Page MenuHomePhabricator

Add monolingual language codes nan-hani, cdo-hani, hak-hans, hak-hant
Closed, ResolvedPublic

Description

Please add the following language codes to the list of language codes supported for monolingual text values.

The language code: nan-Hani
Language name in the language itself or English: Min Nan (Hanji)
The used script, if not obvious: Hani
Where and when the language was or is used: Minnan-speaking area, modern era
The Wikidata item id: Q15901848

The language code: cdo-Hani
Language name in the language itself or English: Min Dong (Chinese characters)
The used script, if not obvious: Hani
Where and when the language was or is used: Min-Dong-speaking people. Modern era.
The Wikidata item id: Q5365165

The language code: hak-Hans
Language name in the language itself or English: Hakka (Chinese character, Simplified)
The used script, if not obvious: Hans
Where and when the language was or is used: mainland China, modern era
The Wikidata item id: Q22827960

The language code: hak-Hant
Language name in the language itself or English: Hakka (Chinese character, Traditional)
The used script, if not obvious: Hant
Where and when the language was or is used: Taiwan, Hong Kong, etc., modern era
The Wikidata item id: Q18165189

Usage example: Use for wikidata items like Q865. Sample statements:

  • han-hani: missing
  • cdo-hani: missing
  • hak-hans: missing
  • hak-hant: missing

Event Timeline

There are a very large number of changes, so older changes are hidden. Show Older Changes
Ab6399 added a subscriber: Ab6399.

I will work on this issue

Change 555688 had a related patch set uploaded (by Ab6399; owner: Ab6399):
[mediawiki/extensions/Wikibase@master] Add several monolingual languages

https://gerrit.wikimedia.org/r/555688

Does langcom approve this? I couldn't find any clear approval so far.
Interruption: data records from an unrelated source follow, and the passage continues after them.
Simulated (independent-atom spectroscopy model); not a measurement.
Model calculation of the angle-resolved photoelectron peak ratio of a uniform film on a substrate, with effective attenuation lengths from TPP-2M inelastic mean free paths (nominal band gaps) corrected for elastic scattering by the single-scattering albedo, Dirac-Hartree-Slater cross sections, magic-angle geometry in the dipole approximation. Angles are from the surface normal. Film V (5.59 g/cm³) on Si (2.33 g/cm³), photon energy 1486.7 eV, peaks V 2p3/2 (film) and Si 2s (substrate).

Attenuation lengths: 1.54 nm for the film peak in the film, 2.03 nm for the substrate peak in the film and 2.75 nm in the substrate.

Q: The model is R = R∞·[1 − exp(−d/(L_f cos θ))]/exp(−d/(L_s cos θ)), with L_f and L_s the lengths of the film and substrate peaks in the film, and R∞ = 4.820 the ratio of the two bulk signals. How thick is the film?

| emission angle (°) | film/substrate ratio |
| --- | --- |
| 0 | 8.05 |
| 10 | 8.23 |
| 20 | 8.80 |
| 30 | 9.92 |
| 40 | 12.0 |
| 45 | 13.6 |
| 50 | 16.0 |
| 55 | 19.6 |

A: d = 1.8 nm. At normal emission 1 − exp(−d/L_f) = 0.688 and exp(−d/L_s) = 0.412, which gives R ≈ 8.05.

I started a discussion in the Langcom about this.

在T180771#4544573中,@C933103写道:

And then for hak... Can someone verify that "Hakka (Traditional Han script)" and "Hakka (Simplified Han Script)" are proper way to describe how Hakka speakers would write their language in Han scripts?

Of course it is one of the correct way to write this language. Ministry of Education, ROC awards Literary Award of Taiwanese and Hakka (教育部閩客語文學獎, their website is https://www.edu.tw) every year. You can see hak-hant here.

Hello, my question was NOT about whether it can be written in Chinese script (which I know it can), instead my question was that, whether there are meaningful differences between "Hakka with Simplified characters" and "Hakka with Traditional characters", as some previously mentioned that in certain other Chinese languages, characters that are currently used by the Simplified script have other function in the written version of that language, making it almost impossible to write the language using Simplified script and thus there are no need to distinguish Simplified - Traditional Chinese for that language. What I would like to know is whether Hakka also fit this situation being described.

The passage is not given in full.